Advanced Machine Learning Company Osaro Captures $3.3 Million

Advanced Machine Learning Company Osaro Captures $3.3 Million

Osaro, a new, San Francisco-based startup that’s developing advanced machine learning known as deep reinforcement learning, has raised $3.3 million in seed funding to take its technology to market.

The money comes from Scott Banister, Jerry Yang’s AME Cloud Ventures, and Peter Thiel, for whom Osaro cofounder Derik Pridmore once worked (first at Thiel’s hedge fund, Clarium Capital, and later as a principal at his venture firm, Founders Fund).

Why it’s interesting: Osaro’s machine intelligence software combines perception (which we’ve seen plenty of in the past, including with image identification) with decision-making abilities that will ostensibly help computer and robotic systems teach themselves to act more efficiently through trial and error (which we’ve seen more infrequently).

We talked with Pridmore yesterday to learn more about the nine-person startup. Our chat has been edited for length.

TC: You don’t have any customers yet, but one of the commercial areas you’re exploring is industrial robotics. Why should these companies pay attention to Osaro?

DP: First, industrial robots aren’t what the average person thinks they are. They don’t have brains. They really just have very precise motors that are controlled by software. But every time you need to do something new, it needs to be reprogrammed by a person. The robots aren’t flexible.

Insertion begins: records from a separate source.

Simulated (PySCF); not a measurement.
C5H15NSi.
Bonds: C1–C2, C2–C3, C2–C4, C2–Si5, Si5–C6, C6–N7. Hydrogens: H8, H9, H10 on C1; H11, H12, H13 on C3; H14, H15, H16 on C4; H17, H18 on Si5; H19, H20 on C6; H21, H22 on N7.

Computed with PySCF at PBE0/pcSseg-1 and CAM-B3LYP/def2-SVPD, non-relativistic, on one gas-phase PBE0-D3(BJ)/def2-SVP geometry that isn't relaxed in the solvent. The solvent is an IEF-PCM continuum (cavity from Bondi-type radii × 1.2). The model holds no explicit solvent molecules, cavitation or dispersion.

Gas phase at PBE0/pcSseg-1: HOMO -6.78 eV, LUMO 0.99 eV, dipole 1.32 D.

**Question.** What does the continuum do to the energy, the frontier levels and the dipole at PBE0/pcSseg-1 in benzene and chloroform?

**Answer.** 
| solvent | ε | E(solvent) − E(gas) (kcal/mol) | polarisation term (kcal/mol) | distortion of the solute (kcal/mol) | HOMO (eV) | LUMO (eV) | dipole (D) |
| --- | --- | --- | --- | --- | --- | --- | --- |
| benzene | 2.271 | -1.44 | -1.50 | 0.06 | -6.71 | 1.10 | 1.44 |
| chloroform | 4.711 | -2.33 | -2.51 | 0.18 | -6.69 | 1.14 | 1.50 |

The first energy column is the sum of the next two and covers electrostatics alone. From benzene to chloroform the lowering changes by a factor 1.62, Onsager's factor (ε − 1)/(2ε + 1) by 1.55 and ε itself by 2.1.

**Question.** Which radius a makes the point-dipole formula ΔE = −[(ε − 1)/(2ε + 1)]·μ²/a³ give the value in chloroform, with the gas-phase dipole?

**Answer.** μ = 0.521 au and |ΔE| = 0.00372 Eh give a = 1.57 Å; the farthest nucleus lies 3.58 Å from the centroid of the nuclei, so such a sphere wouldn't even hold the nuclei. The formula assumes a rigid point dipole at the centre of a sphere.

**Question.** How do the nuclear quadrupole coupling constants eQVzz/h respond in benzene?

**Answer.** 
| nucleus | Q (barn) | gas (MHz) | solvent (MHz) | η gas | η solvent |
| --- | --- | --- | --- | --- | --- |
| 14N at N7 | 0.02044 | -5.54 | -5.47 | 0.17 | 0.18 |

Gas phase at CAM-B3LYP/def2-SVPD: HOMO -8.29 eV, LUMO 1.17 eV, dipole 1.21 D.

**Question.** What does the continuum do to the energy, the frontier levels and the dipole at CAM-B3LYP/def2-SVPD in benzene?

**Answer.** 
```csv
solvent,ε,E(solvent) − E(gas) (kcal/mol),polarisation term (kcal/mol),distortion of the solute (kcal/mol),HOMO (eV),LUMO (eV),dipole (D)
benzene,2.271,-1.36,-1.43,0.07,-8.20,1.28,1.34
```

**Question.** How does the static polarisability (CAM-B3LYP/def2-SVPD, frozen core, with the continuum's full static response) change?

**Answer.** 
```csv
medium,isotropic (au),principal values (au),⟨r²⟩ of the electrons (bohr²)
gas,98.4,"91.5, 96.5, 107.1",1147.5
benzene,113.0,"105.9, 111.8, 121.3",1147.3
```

That trend used to work, but what used to take a year for a robot to make now takes a month [in many cases], and if it takes a month to set up a robot and the robot runs [that task] for just one month, that’s inefficient. [Our technology] enables you to grab a robot and train it a few times and let it start training itself from there. You only have to tell it when it’s successful or it fails by giving it a score.

TC: Do you have beta customers we could name for readers?

DP: We’re working on a pilot right now. These are complex solutions, so we need to partner with people to show that we can handle technical requests that others can’t.